1
$\begingroup$

I have $\bar{x}_i$ for $ 1\leq i\leq m$ as the estimated mean of each of $m$ samples with size $n$ of a random variable $X$. I want to estimate the value of $\sigma_\bar{X}$ with this information. I guess that the correct estimate is:

$$\hat\sigma_\bar{X}=\sqrt{\frac{\sum_{i=1}^m(\bar{x_i}-\bar{\bar{x}_i})^2}{m-1}}.$$

I would like to know if it's correct and if not the method for find the correct estimation.
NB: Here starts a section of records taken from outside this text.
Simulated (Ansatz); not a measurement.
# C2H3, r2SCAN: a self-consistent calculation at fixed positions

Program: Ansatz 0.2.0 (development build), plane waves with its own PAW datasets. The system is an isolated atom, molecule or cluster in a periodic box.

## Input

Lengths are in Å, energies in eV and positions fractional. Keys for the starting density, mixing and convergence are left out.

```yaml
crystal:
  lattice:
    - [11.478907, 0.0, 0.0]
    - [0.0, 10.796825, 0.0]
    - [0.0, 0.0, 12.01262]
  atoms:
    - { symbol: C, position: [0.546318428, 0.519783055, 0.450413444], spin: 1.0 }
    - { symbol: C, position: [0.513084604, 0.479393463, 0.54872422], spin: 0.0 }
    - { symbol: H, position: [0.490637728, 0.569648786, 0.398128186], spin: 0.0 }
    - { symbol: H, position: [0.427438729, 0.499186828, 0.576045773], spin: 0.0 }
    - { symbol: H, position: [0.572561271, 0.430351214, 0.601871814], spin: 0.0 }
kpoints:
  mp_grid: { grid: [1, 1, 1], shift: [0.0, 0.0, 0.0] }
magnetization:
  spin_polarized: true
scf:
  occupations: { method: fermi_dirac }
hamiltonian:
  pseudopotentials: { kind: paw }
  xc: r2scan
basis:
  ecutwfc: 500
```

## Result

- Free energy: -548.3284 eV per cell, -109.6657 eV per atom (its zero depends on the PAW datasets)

( I haven't access to the $mn$ original values)

  • 1
    You mention estimating the standard deviation $\sigma_{\bar X}$ but your displayed equation was for an estimate of $\sigma_{\bar X}^2,$ so I edited your typesetting. Please re-edit or leave me a Comment, if this is not now what you intended.2017-02-22

2 Answers 2

1

There is no such thing as a correct estimator, although sometimes there are optimal ones according to certain criteria.

Preaching aside, you can just think of your successive measurements of the sample mean as samples of the random variable $\bar X_n.$ The estimator you wrote down is a very popular estimator of the standard deviation for $m$ samples of a random variable, so it's probably not a bad choice, given that the fairly weak assumptions that make this estimator typically have good properties hold.

If the individual random variables comprising the groups of size $n$ are known to be independent and you have all the data (not just the sample means) you could also just do the sample variance of the whole batch and use the fact that $Var(\bar X) = Var(X)/n.$

1

This is a reasonable way to estimate the standard deviation $\sigma_{\bar X}$ of the $m$ means $\bar X_i$. This method works especially well for normal data. Even if the original observations ($n$ of them used to find each $\bar X_i$) are not exactly normal, then by the Central Limit Theorem, the means may be nearly normal. Generally speaking, the larger $n$ is, the more nearly normal the means.

But there are some exceptions. If the original observations were exponential (e.g., waiting times or reaction times) then the $\bar X_i$ would have a gamma distribution, not a normal distribution. Also, if the original observations were Poisson (e.g., counts of rare events) then the quantities $n\bar X_i$ would also be Poisson. In both of these situations one can find better ways to estimate the variance or standard deviation, based on the means (rather than on the formula you give).

So knowing the nature of the underlying distribution might lead you to better ways of estimating (either estimates aimed more accurately at the right target value or estimates with more precise performance hitting close of the target value with less scatter.)

Also, if you have the $mn$ original values, you could test whether the variance stays the same from one batch (of $n$ observations) to another. Moreover, there might be better ways to estimate the underlying variability by using all $mn$ values in a slightly different way.

Therefore, finally, (1) if you have reason to believe that the $mn$ original values might not be (at least close to) normally distributed (especially with very small $n$) or (2) if you still have access to these original values, you should describe the circumstances more precisely, and maybe one of us can recommend a better way to estimate $\sigma.$